I’ve long struggled with my desire for everything to be “perfect.”
For a while, I tried to search for the right moment where everything just clicks. Ideally, I’d be on top of my responsibilities and caught up on sleep — operating at some peak version of myself that I’d seen clearly in my head since I was probably twelve. That moment never came, but I continued waiting for it anyway.
Throughout high school, I’ve always felt like I could be more “in control” of my life, but the finish line kept on moving out of reach. Tests and essays piled up, and before I knew it, I was treating my life like a series of hurdles to jump over rather than a path to just walk through.
So naturally, I glamorized the idea of escape. My version of peace was specific: an afternoon spent lying on a beach with a book — no obligations, no clock and nowhere to be. I’d daydream about it during class, during the exact moments I was supposed to be present, thus never actually being happy within my current reality. I was basically fantasizing about being unemployed, which is strange for someone whose only job is going to school and doing homework.

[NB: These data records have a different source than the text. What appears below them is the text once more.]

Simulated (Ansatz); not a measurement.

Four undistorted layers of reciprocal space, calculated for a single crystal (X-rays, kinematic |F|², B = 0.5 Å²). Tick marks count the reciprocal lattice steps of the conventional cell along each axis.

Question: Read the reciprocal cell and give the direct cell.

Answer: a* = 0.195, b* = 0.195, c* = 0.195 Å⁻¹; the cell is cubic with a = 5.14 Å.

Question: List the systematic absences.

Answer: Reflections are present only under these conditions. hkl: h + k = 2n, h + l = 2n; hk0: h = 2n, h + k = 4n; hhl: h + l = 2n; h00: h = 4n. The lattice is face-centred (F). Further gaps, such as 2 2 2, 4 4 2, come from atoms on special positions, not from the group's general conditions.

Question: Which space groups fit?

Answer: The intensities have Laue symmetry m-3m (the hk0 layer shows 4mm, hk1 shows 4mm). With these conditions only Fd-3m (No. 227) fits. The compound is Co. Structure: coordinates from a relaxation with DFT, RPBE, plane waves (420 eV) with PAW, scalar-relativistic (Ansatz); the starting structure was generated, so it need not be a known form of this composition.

The problem wasn’t necessarily my responsibilities, but rather, my belief that real life could only start once they were gone.
Sometime this year, I just got tired of waiting. I started noticing that the long awaited breaks I had idealized didn’t actually feel like relief. I still found something to be anxious about and my only accomplishment that felt “productive enough” was going to Solidcore. Relaxation felt conditional, like something I needed to earn by completing my to-do list, which was genuinely never-ending. And thus, I realized that my restlessness came from how my idea of peace required a clean slate.
This revelation didn’t make the tasks in front of me disappear, but they felt less suffocating once I stopped treating my happiness as contingent on their completion. And ultimately, I realized that there’s no divine rulebook that determines the conditions in which of my happiness could exist.
Here’s what nobody tells you, or maybe you just don’t hear it until you’re ready: after college there are jobs, then mortgages, then aging parents and health insurance and approximately hundreds of other ongoing situations that do not resolve. Life does not reach a state of completion. The clean slate is not coming. At some point, you have to make peace with the fact that about seventy percent of any day is just stuff you have to get through, whether it’s errands or obligations. Things that aren’t fun but need to be done. That’s not a bad life, just real life.
The other thirty percent, moments for yourself that actually feel good, become more satisfying when you’re not preoccupied with wishing that they were longer.
My mindset, I’ve learned, is just procrastinating on being happy. It tells you that you’ll enjoy your life when things are in order, but they never are. So you wait to feel happy, and that moment is always just past the next deadline, just on the other side of whatever’s making this week feel impossible. The only way out is to love life as it is, wherever we’re at.